Monday, June 1, 2015


Planned, Plotted, and Polished by--
Roy Thomas, Author/Editor & Gil Kane, Artist
Inker: Dick Giordano | Colorist: Glynis Wein | Letterer: L.P. Gregory

You are Iron Fist. You stand tensely -- too tensely -- aware of their eyes on you: Yu-Ti, the Hooded One, and his four Dragon-Kings

And, facing you, four others edge closer, searching for an opening -- a moment of weakness -- the careless flickering of an eyelid.

For, this is your day of destiny, Iron Fist. Today you will eat of the fruit of the tree of immortality -- or else drink deep of the elixir of death--!

The Plot: Observed by Yu-Ti, the August Personage of Jade, Iron Fist spars with four men and defeats them all, completing the Challenge of Many. He then flashes back to a day ten years earlier, when he -- young Danny Rand – along with his parents and his father’s business partner, Harold Meachum, searched the Himalayas for the mystical city of K’un L’un. But their quest was cut short when Meachum killed Danny’s father, sending him plummeting into a crevasse. Danny and his mother fled.

Back in the present day, Iron Fist next faces the Challenge of the One, battling an unstoppable masked fighter called Shu-Hu. When Shu-Hu gets him on the ropes, Iron Fist flashes back again and recalls that his mother was mauled to death by wolves just as they discovered K’un L’un. The city’s defenders saved Danny from the wolves and took him in.

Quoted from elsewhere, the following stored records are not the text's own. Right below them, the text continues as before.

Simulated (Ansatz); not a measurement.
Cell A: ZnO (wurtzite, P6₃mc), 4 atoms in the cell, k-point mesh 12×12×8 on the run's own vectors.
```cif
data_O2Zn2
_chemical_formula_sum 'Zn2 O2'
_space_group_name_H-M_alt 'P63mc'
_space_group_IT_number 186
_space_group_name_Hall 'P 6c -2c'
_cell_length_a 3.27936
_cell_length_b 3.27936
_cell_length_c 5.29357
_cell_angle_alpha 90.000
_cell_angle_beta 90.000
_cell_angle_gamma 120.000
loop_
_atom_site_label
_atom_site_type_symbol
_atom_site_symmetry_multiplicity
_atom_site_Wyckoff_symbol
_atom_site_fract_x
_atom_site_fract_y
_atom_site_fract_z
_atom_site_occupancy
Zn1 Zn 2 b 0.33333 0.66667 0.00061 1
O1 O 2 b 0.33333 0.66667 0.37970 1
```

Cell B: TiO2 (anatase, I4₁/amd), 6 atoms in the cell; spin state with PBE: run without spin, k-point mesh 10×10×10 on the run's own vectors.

The memories spur Iron Fist to victory and he defeats Shu-Hu, which turns out to be a robot. Yu-Ti congratulates Iron Fist on his victory and offers him the choice between immortality or death.

Continuity Notes: Obviously this issue marks the first appearance of Danny “Iron Fist” Rand, as well as his parents, Wendell and Heather, and Wendell’s traitorous partner, Harold Meachum. The duo’s company, Rand-Meachum, is mentioned as well.
Also making their debuts here are the city of K’un L’un, fashioned after the legend of Shangri-La, and its ruler, Yu-Ti.

It's noted that Danny was nine years old when his parents died, and present-day narration states that the tragedy happened almost ten years earlier, so I suppose that makes Iron Fist eighteen or nineteen at this point. Which is way younger than I've ever imagined him. I've never understood the appeal of teenage heroes. Why can't he be twenty-something?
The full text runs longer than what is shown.